HLCA 001 Merthyr Tydfil: Historic and Commercial Core Pre-
and early industrial settlement core with later expanded industrial settlement:
pre-industrial religious, commercial and administrative centre developed
during the post-medieval and industrial period; post-medieval, 19th and
20th century religious, commercial, administrative and other buildings;
historic events and associations; industrial transport corridor.
The development of this landscape from the village of Merthyr Tydfil, centred on the medieval church, occurred as the result of the establishment of the first ironworks at the head of the Taff Valley in the middle of the 18th century. From the early 19th century a regular plan and wide straight streets was imposed on the earlier irregular plan of the initial industrial development of the original village. This area contains a few surviving buildings of medieval origin, extensively remodelled at a later date, together with a number of impressive 19th and 20th century civic and religious buildings.
The historic landscape area of Merthyr Tydfil: Historic and Commercial Core comprises the commercial and medieval core around the church of St. Tydfil and the primary expansion area of Glebe land, and the development at Twynyrodyn.
Initial urban expansion occurred at the village o f Merthyr Tydfil began following the establishment of the first ironworks at the head of the Taff Valley in 1759-65. The upsurge in development, however, appears to date to the l780s, by which time four ironworks, Dowlais, Plymouth, Cyfarthfa, and Penydarren, were in operation.
The settlement of Merthyr Tydfil initially developed according to the street/road pattern established during the medieval and immediate post-medieval period and by 1799 the area to the south of the Morlais Brook had seen major, if haphazard, urban expansion and was well advanced to becoming a major urban centre. The core area at this time focused on the medieval nucleus of the parish church of St. Tydfil, Maerdy House and the Court House and comprised High Street, Bridge Street, Broad Street, Mill Street, Swan Street, Yew Street, Cross keys Lane and the Upper end of Plymouth Street. The lack of planning in the layout of the ironworkers' settlement, remarked upon by BH Malkin in 1803, was particularly evident in the area to the south and east of St. Tydfil's Church. Here the influence of the organic village layout was strongest. The haphazard layout of this area appears to have survived until the area was cleared during the latter half of the 20th century; it was this area, which contained the highest density, and perhaps the poorest of Merthyr's housing stock.

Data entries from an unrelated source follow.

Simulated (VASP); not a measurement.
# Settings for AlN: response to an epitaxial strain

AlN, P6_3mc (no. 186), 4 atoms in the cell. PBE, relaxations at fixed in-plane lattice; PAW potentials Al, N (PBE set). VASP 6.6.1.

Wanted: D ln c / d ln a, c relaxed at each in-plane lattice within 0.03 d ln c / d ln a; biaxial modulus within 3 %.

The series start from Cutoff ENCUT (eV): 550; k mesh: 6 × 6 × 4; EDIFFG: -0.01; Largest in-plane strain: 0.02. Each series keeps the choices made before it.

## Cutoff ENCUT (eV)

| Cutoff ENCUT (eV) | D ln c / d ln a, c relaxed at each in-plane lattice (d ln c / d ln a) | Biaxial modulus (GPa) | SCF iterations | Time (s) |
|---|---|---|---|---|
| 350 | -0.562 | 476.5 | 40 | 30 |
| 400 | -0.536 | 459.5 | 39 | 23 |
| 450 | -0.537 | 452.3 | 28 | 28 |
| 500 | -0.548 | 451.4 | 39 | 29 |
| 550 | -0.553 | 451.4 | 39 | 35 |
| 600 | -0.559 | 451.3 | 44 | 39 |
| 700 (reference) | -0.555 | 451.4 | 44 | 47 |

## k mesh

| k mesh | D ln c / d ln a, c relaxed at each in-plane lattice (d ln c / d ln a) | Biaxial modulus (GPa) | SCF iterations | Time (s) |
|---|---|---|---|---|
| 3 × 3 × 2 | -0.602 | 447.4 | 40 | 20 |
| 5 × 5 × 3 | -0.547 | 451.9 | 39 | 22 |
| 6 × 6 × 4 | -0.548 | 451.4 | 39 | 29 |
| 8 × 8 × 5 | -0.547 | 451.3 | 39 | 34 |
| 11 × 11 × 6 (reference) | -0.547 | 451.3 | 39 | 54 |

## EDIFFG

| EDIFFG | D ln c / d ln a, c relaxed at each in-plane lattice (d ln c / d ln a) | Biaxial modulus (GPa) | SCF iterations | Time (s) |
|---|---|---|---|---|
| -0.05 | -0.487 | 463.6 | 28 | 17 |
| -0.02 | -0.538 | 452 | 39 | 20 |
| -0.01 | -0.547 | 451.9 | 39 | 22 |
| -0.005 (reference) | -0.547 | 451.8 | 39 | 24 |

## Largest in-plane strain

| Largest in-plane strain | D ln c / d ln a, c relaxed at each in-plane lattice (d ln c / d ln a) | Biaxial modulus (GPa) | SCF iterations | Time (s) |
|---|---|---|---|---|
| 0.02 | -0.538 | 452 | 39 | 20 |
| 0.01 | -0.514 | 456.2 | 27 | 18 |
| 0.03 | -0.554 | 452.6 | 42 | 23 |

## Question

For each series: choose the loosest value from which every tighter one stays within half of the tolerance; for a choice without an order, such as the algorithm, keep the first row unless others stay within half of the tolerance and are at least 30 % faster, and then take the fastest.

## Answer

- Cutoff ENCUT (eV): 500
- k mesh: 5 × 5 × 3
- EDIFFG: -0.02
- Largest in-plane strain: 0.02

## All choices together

A major urban redevelopment of part of the area had occurred, however, by 1806, and wide, straight streets were now characteristic and a regular layout had been imposed on the development of the Glebeland area (Malkin 1804; 1808). Cartographic evidence supports this development; by 1813-14 development of the core area included buildings to either side of High Street, particularly in the area of Pontmorlais, the laying out of Castle Street, Cross Street. Glebeland Street. Glebeland Place and Ynysgau Street.
By 1836 with the addition of Clive (later Wellington Street), Thomas (later Victoria Street) and Graham Streets and the Market House, forming a new commercial area to the west of High Street, the core area was more or less complete. The town now boasted numerous non-conformist chapels and churches, numerous public houses, a market place, post office, and the Castle Hotel and Posting House.
Further infilling and urban re-development occurred during the period 1836-1875. The increase in the density of housing to the south and east of the St. Tydfil's Church was a notable feature of the period as was the addition of further terraced rows behind existing streets, such as to north of Castle Street, and between Clive and Bridge Streets. The latter was a direct result of the economic boom years of the 1830s and 40s. The area between Graham Street and Swan Street has also been redeveloped with the insertion of Albert Street to produce a more regular grid pattern. Also striking was the apparent wholesale remodelling of properties fronting onto High Street, including the development of the former rear yard areas; this suggests a change over from a predominantly domestic to predominantly commercial function.
Little further change in the layout of the area occurred until redevelopment of the area to the west of High Street during the 20th century.
As well as containing a few surviving pre-industrial structures such as the Court House (a probable medieval building remodelled during the 18th century) and the 18th century Crown Inn, the area also boasts many of Merthyr's most impressive 19th and 20th century buildings, too many to mention individually here. A small selection might include St. Tydfil's Church (rebuilt 1820-21 later transformed by IL Pearson, 1894-1901, Neo-Romanesque style); St. David's (1846-47 TH Wyatt and Brandon, Early English style); and the Carnegie Library (1935-6 T Edmund Rees).
The area of Twynyrodyn initially developed between 1799 and 1813-14; a feature of the period was linear ribbon expansion up Twynyrodyn Hill, including Coed Cae Court to the north, a chapel and burying ground. The settlement at Twyn-yr-Odyn expanded over the intervening period so that by 1875, additional ribbon development was almost complete along Twyn-yr-Odyn Road and to the south William, Mary and Rees Streets had been added. Dyke Street was added by 1905 just to the west, and by 1918, Hampton Street.